Hubness reduction and analysis tools
Project description
scikit-hubness
(NOTE: THIS IS CURRENTLY UNDER HEAVY DEVELOPMENT. A reasonably stable version will be available soon, and will then be uploaded to PyPI).
scikit-hubness
comprises tools for the analysis and
reduction of hubness in high-dimensional data.
Hubness is an aspect of the curse of dimensionality
and is detrimental to many machine learning and data mining tasks.
The skhubness.analysis
and skhubness.reduction
packages allow to
- analyze, whether your data sets show hubness
- reduce hubness via a variety of different techniques
- perform downstream analysis (performance assessment) with
scikit-learn
due to compatible data structures
The skhubness.neighbors
package acts as a drop-in replacement for sklearn.neighbors
.
In addition to the functionality inherited from scikit-learn
,
it also features
- approximate nearest neighbor search
- hubness reduction
- and combinations,
which allows for fast hubness-reduced neighbor search in large datasets (tested with >1M objects).

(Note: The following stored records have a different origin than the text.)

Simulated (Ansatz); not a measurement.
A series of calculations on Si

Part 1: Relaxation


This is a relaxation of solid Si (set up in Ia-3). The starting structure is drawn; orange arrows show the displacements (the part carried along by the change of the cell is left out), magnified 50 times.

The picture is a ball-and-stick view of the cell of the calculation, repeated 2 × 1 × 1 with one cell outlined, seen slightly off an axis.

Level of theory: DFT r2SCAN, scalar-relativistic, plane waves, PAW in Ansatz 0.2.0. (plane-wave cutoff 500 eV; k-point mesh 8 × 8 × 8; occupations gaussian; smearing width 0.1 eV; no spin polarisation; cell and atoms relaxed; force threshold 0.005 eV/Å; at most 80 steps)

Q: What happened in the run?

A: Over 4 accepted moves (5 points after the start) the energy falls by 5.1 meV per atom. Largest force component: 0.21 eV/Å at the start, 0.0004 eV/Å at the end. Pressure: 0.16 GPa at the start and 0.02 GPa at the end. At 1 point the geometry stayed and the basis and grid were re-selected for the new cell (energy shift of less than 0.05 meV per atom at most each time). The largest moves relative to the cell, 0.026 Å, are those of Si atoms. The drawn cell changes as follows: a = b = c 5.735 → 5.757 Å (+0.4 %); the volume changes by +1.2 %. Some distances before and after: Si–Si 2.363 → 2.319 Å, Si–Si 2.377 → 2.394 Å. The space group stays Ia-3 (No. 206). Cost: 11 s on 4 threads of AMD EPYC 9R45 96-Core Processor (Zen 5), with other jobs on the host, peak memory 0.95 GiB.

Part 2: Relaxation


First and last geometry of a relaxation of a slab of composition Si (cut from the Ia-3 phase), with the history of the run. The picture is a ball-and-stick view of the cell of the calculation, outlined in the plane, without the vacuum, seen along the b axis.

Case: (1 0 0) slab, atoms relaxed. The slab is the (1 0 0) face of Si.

We follow the API conventions and code style of scikit-learn
.
Installation
Make sure you have a working Python3 environment (at least 3.7).
Use pip to install the latest stable version of scikit-hubness
from PyPI:
pip install scikit-hubness
Dependencies are installed automatically, if necessary.
scikit-hubness
requires numpy
, scipy
and scikit-learn
.
Approximate nearest neighbor search and approximate hubness reduction
additionally requires nmslib
and/or falconn
.
Some modules require tqdm
or joblib
. All these packages are available
from open repositories, such as PyPI.
For more details and alternatives, please see the Installation instructions.
Documentation
Documentation is available online: http://scikit-hubness.readthedocs.io/en/latest/index.html
Quickstart
Users of scikit-hubness
may want to
- analyse, whether their data show hubness
- reduce hubness
- perform learning (classification, regression, ...)
The following example shows all these steps for an example dataset
from the text domain (dexter). (Please make sure you have installed hubness
).
# load the example dataset 'dexter'
from skhubness.data import load_dexter
X, y = load_dexter()
# dexter is embedded in a high-dimensional space,
# and could, thus, be prone to hubness
print(f'X.shape = {X.shape}, y.shape={y.shape}')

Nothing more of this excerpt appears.